You’re always in alignment with something
I have an engineer turned client whisperer friend I meet every Sunday morning. Or at least the Sunday mornings when we’re both in town. So — many a Sunday morning but not all, since we’re both travelers by inclination and occupation.
One morning Scott was speaking of an in-law who’d sunk into a deep rut of self-obsession with his problems in recent years. To the point it was all he spoke of. And consequently all he seemed to believe in anymore.
His mind’s event horizon had imploded. So narrow was his focus that solutions lobbed in conversation could not be heard by him. Not in a real way that might open his mind and hence his experience to other possibilities. Possibilities that might free him from the life issues that plagued him.
I’ve been like that too often to note here. In every crisis I’ve lived through there’s a moment so tiny and tight and suffocating I’m forced to burst out of the confines of my own thought — or forever languish in a living hell I’ve become too small to improvise my way out of.

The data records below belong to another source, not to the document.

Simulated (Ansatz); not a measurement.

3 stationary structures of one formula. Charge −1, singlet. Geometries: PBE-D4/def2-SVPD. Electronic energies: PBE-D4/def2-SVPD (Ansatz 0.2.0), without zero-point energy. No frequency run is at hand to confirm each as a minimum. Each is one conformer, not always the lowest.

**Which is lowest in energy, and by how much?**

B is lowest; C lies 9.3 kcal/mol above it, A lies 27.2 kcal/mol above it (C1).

“You’re always in alignment with something. You just have to figure out what it is.”
~ Scott Doyle
Liberation comes one what if at a time.
What if I don’t accept I’m doomed to live this way till the end of my days?
What if there are options out there I could see if I raised my head up a little? Breathed a little? Created a space to free flow better thoughts a little?
I’ve learned to trust in transformation because of the turnabouts that have come my way once I relinquished my relentless obsession with current facts.
Once my mind gets playful even a little bit, it’s often astounding the resources that come my way. Options spring to life in front of me.
I don’t even have to see them in my mind’s eye. I don’t even have to envision the solutions. I just have to allow my thoughts to conceive of a different outcome than the current trajectory.
Something about this freeing of your mental limitations draws to you a wider range of interventions.
A new, slightly improved reality intervenes . . . and keeps doing so . . . until ultimately you’re standing in a vastly improved place.
As Scott says, you’re always in alignment with something.
Looking at my expectations is my gut check for what I’m aligned with. If I’m expecting nothing but woe, nothing but travail, it’s time to change that alignment. Till I’m aligned with the invisible winds of uplift again.